Electric Cars In the Netherlands: Exploratory Data Analysis with Python

Author:Murphy  |  View: 25237  |  Time: 2025-03-23 19:48:43
Smart EQ Car, Image Source https://en.wikipedia.org/wiki/Smart_electric_drive

When was the first electric car registered? (Spoiler: it was much earlier than most people may think.) Which Cars are more expensive, the electric Porcshe or Jaguar? Exploratory data analysis (EDA) is not only an important part of building every data pipeline, but it is also a pretty interesting process. In this article, I will use the Dutch RDW (Netherlands Vehicle Authority) public dataset to find information about electric cars. We will see which data can be extracted and displayed with Python, Pandas, and Bokeh.

Let's get started.

Loading the data

The RDW ("Rijks Dienst Wegverkeer", https://www.rdw.nl) is a Dutch organization that handles approvals and registration of motorized vehicles and driving licenses in the Netherlands. As a public governmental institution, it has its data available to everyone. Most interesting for us is the "Gekentekende voertuigen" ("Vehicles with license plates") dataset. It is available for free under a Public Domain license and can be downloaded from opendata.rdw.nl. The file size is about 10 GB; it contains information about all vehicles, registered in the Netherlands since 1952. Processing a file of such a size can also be a challenge – which makes the task more interesting.
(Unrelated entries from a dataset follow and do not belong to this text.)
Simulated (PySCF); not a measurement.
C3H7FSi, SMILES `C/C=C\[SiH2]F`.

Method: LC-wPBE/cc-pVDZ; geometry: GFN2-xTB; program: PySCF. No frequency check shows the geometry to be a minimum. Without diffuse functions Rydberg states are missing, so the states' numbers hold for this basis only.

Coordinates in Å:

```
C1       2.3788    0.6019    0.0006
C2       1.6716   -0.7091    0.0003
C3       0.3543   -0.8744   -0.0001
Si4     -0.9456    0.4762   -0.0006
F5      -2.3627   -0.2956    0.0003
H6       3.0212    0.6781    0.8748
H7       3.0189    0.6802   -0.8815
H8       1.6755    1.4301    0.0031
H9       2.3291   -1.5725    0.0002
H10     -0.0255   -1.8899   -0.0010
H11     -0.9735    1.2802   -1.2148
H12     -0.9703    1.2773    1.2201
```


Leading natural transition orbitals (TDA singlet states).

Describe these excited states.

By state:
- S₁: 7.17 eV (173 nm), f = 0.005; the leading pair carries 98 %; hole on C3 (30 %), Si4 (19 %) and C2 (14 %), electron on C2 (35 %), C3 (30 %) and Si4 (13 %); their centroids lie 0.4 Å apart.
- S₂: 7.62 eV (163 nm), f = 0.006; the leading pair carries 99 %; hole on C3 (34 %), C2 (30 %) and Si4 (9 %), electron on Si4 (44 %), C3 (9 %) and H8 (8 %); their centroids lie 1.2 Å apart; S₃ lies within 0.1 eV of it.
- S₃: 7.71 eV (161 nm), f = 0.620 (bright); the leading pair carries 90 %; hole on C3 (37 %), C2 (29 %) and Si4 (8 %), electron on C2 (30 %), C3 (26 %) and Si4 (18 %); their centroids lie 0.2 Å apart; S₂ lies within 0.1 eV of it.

I will use Jupyter Lab, in this case, it is more convenient than using a standard IDE because reloading the 10 GB file every time a project is starting not looks like a good idea. Also, I will use Pandas for processing and Bokeh for visualization. First, let's import the needed libraries:

import os
import pandas as pd
import numpy as np
import datetime

from bokeh.io import show, output_notebook, export_png
from bokeh.plotting import figure, output_file
from bokeh.models import ColumnDataSource, LabelSet, Whisker
from bokeh.palettes import *
output_notebook()

Now we are ready to load the dataset. Let's try a "naive" approach first:

filename = "Open_Data_RDW__Gekentekende_voertuigen.csv"
df = pd.read_csv(filename)
display(df)

After running this code, the PC is freezing for about 30 seconds… and the Python kernel is crushing. Oops. It's not only loading slowly, but we also don't have enough memory. At least on my computer, 32 GB of RAM was not enough for that task.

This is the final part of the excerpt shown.